Zola’s bastards: The (non?)realism of the 21st century real

seeds_fotorHere is a perhaps odd question: Are theatres of the real (documentary, verbatim, immersive, site-specific performance) realistic/naturalistic or non-realistic/non-naturalistic?

What makes me ask? I am (re)reading essays in Get Real: Documentary Theatre Past and Present edited by Alison Forsyth and Chris Megson in preparation for writing up a chapter on mediatized verbatim (My case studies will be Annabel Soutar’s Seeds and 300 Tapes by Public Recordings.) Derek Paget in his contribution seeks to recap the “broken tradition” of documentary theatre. He makes the argument that naturalistic theatre traditions are more durable, more flexible and as a result more enduring over time. “Naturalistic theatrical forms can bend with the winds of social and cultural change, developing their reproduction of the believable social behaviours that continue to interest the bulk of theatre-going — and screen-watching– publics” (Paget 225). By contrast, non-naturalistic forms rise up to confront particular political circumstances. When those crises pass, the need for confrontational styles recedes. As a result those forms are discontinuous; each generation of theatre makers need to relearn the techniques.

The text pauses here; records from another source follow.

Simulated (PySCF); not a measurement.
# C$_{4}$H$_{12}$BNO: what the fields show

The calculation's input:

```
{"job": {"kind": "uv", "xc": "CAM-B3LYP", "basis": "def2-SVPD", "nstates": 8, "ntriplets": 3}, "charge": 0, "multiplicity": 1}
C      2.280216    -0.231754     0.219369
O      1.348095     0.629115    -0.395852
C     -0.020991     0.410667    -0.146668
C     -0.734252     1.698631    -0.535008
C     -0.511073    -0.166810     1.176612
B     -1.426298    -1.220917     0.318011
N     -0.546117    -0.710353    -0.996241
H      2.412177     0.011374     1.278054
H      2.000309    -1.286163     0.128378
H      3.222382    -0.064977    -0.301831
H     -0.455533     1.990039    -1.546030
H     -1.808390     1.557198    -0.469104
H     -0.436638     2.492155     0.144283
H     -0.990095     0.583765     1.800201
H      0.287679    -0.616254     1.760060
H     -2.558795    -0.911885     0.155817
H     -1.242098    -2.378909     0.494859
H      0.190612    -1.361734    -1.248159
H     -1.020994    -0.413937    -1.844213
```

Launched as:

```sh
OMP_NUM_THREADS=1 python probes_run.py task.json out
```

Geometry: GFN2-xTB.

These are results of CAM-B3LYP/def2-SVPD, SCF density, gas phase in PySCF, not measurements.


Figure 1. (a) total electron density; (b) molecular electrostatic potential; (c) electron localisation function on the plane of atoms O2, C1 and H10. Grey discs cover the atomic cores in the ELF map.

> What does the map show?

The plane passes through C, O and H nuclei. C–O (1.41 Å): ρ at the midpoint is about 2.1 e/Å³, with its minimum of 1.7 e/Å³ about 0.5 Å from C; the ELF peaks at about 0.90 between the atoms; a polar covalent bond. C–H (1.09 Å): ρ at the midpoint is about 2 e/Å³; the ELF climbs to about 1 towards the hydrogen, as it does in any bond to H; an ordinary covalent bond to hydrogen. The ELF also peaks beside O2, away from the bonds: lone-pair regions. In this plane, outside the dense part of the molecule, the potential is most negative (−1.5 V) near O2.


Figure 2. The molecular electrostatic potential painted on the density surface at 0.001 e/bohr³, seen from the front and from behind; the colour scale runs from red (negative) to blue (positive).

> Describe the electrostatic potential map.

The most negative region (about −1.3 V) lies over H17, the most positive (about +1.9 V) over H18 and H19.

This is all good. But the point where I got hung up was on the seemingly straightforward assumption that documentary theatre is non-naturalistic. (Boing! What?)

On the one hand, there is no reason why this should be perplexing. Documentary theatre does not seek to create a fictive cosmos and so does not mimetically represent the world. The performers are figured more ‘speakers’ than characters, often addressing the audience directly and emphasizing their ‘presence’ as actors/documentarians. Stereotypically, the scenography of documentary theatre likewise tends to perform its own ‘invisibility.’ A stage with ‘neutral’ practical lighting, chairs, (sometimes music stands to hold the texts), featuring performers in street clothes (i.e., not costumes). When naturalistic vignettes are presented in this genre, they are episodic and spare. The (attempted) effacement of the frills of theatrical illusion is a targeted reality-effect that supports the impression of an authentic truth.

But… here’s where I boggle. Documentary theatre, which brings the thing itself to the stage — the text, the actual people, the site–does so with the intention of being as ‘real’ as possible. A goal that Émile Zola would uphold as laudable. The core characteristics of Zola’s naturalism limn a theatre that presents an illusion of reality through various strategies. Using scientific observation, the aim is to show things as they really are, focusing on environmental and socioeconomic factors that determine human behaviour. As Marvin Carlson notes, a key strategy of ‘high naturalism’ involved bringing actual real-world material to the stage. Carlson in his book Shattering Hamlet’s Mirror, in chapter after chapter, persistently puts theatre of the real on a continuum with historical realist practice/realism/naturalism. Now clearly, 21st-century postdramatic performances differ significantly from 19th-century naturalism, specifically in their mimetic engagement with the world. Naturalism presents ‘reality’ through illusion/representation. Real things are staged to be ‘other’ real things that are virtually identical. Theatres of the real attempt (impossibly) to short-circuit representation and stage the thing ‘raw’; real things remain themselves. The ontological use of ‘real’ material is different but the goals are the same. Certainly, documentary theatre is a realist form.

Grrr. I don’t know. Perhaps I am splitting semantic hairs here. But words do matter. Do we call Zola’s naturalism documentary? (The ‘document’ is the world. Like a photograph.) Do we call theatres of the real ‘realist’ without being ‘naturalistic’? ‘Realist’ but not ‘realism’?